At school, they ask me to solve this question: For $n \in \mathbb{N}$ and $x > 0$ we define
$P_n(x) = \frac{1}{2\pi i}\int_{\Sigma}\frac{\Gamma(t-n)}{\Gamma(t+1)^2}x^t dt$
where $\Sigma$ is a closed contour in the t-plane that encircles the points 0,1,...,n once in the positive direction (for example, $\Sigma$ could e the circle of radius $R>n$ around the origin).
(a) Show that $P_n$ is a polynomial of degree $n$.
-> I have already shown (using te residue theorem) that this polynomial is equal to $P_n(x) = \sum_{k=0}^n \frac{(-1)^{n-k}}{(n-k)!\Gamma(k+1)^2}x^k$
(b) Show that $\int_0^\infty P_n(x) x^k e^{-x} dx = 0$ for $k = 0,...,n-1$.
-> I have already shown that this integral is equal to $\sum_{h=0}^n \frac{(-1)^{n-h}(h+k)!}{(n-h)!(h!)^2}$, but from there I don't see that this will be equal to zero for the appropriate k.
Question c and d are related to this one I think. There they ask:
(c) What is the value of the integral above for $k = n$?
(d) Calculate $\int_0^\infty [P_n(x)]^2 e^{-x} dx$
Can someone please help me with finding/proving (one of) these? Thanks!
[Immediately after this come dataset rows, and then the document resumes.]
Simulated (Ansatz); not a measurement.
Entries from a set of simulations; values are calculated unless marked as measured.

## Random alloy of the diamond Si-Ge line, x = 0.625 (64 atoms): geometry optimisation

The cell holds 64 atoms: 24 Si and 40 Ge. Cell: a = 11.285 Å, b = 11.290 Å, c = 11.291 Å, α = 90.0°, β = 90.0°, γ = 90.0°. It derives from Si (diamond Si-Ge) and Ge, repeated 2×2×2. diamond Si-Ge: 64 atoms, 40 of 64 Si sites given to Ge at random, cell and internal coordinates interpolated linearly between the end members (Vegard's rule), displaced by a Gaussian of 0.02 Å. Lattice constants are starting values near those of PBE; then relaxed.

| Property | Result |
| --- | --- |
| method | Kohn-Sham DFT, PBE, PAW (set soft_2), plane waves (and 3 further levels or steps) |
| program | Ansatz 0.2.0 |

Update: For question (b), we can just use an approximation where we get that the integral $\left | \oint_\Sigma \frac{1}{2\pi i}\frac{\Gamma(t-n)}{\Gamma(t+1)^2} \Gamma(t+k+1)dt \right |$ will be less then $O(R^{k-n})$ for $k<n$. Now (c) is the biggest question for me. I really don't see how to get there.